Mahlangu said the safety, convenience, integration and affordability of public transport were also of concern to Satawu.

He noted that it took three minibus taxis to reach Sandton from Soweto, with parents then often leaving home before their children woke and arriving home after they had already gone to bed.

University of Johannesburg Department of Transport and Supply Chain Management senior lecturer Dr Vaughan Mostert also supported the idea of improved public transport, noting that “ten times more” people must use such systems in South Africa.

He also urged government to finally put in place a national transport body, as per its policy, that could introduce integrated public transport.

Mostert believed it would serve Gauteng better to have bus routes running from Vanderbijlpark to Moloto, Heidelberg to Hammanskraal, and another “four or five routes” linking Pretoria and Johannesburg rather than a “four-lane highway”.

Business Unity South Africa acting executive director economic policy Coenraad Bezuidenhout had praise for Sanral as “government’s most effective implementing agency”, but also pointed out its inability to make policy – and, therefore, implement alternatives to toll fees.

The fuel levy fell within the ambit of National Treasury.

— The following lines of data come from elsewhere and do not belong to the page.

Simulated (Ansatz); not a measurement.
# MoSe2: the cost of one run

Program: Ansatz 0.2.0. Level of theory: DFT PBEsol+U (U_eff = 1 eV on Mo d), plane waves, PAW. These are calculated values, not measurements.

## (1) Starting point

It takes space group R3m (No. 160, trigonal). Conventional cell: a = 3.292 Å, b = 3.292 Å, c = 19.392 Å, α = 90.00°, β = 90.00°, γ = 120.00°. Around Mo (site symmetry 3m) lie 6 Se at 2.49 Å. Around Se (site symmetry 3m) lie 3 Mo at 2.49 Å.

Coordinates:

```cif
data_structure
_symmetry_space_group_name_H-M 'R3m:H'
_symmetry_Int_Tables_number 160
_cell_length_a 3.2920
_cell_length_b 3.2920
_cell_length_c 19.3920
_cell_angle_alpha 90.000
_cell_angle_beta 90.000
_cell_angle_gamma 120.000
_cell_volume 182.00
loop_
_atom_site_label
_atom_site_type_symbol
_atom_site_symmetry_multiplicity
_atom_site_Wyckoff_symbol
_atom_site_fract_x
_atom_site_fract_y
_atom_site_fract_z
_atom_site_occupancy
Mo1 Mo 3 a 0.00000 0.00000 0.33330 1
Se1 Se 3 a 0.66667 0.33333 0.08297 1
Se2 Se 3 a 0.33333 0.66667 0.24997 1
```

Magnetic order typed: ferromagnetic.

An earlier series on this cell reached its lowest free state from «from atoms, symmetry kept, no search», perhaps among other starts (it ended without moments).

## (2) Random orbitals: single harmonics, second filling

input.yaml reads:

Bezuidenhout said Busa was still investigating the lowered toll fee structure, but was not yet in a position to comment on it, as it still had some questions pending with Sanral CEO Nazir Alli.

He said the two sides of the debate were whether the GFIP should be funded through urban tolls or a ring-fenced fuel levy, or urban tolls and a ring-fenced fuel levy.

Bezuidenhout also raised the point that Gauteng contributed 34% of South Africa’s gross domestic product, with nearly all goods passing through Gauteng at some point in time, making the GFIP toll project a “national issue”, as “costs will be passed on”.

He added that no other developing country had the extent of urban tolling planned for South Africa.

“The complexity is mind-boggling.”

Automobile Association of South Africa public affairs head Gary Ronald highlighted that the AA still believed a ring-fenced fuel levy to be the “best collection method at the least cost” to recuperate the costs of the GFIP.

South Africa last year raised R32-billion in fuel levies, from which tax rebates for the fisheries and agricultural sectors should then be deducted.

Ronald added that congestion would be a reality on the new freeways within three to four years.

He also added that last year’s R29-billion road infrastructure budget was having less effect than what the AA had anticipated.

He said it appeared as if government was paying companies three to four times to fix the same road.

Alli responded to the panellists by saying that the financial cake in South Africa was only so big, and that tolling was viewed as an acceptable solution to fund infrastructure.

He quipped that the options available to government were limited, and included tolling, with the alternatives being raising taxes, borrowing more money or printing money.

Alli added that critics were quick to overlook the benefits an improved road system could bring to the economy, such as reducing vehicle running costs, or saving time spent on the road.

“The fact that we created jobs also seem to pass people by.”

He also responded to Satawu remarks about the tenders for the GFIP being “flawed”, by directing Mahlangu to the auditor-general, who had given Sanral a clean bill of health.

He emphasised that Gauteng’s freeways were in dire need of improvement, and “that doing nothing” had not been an option.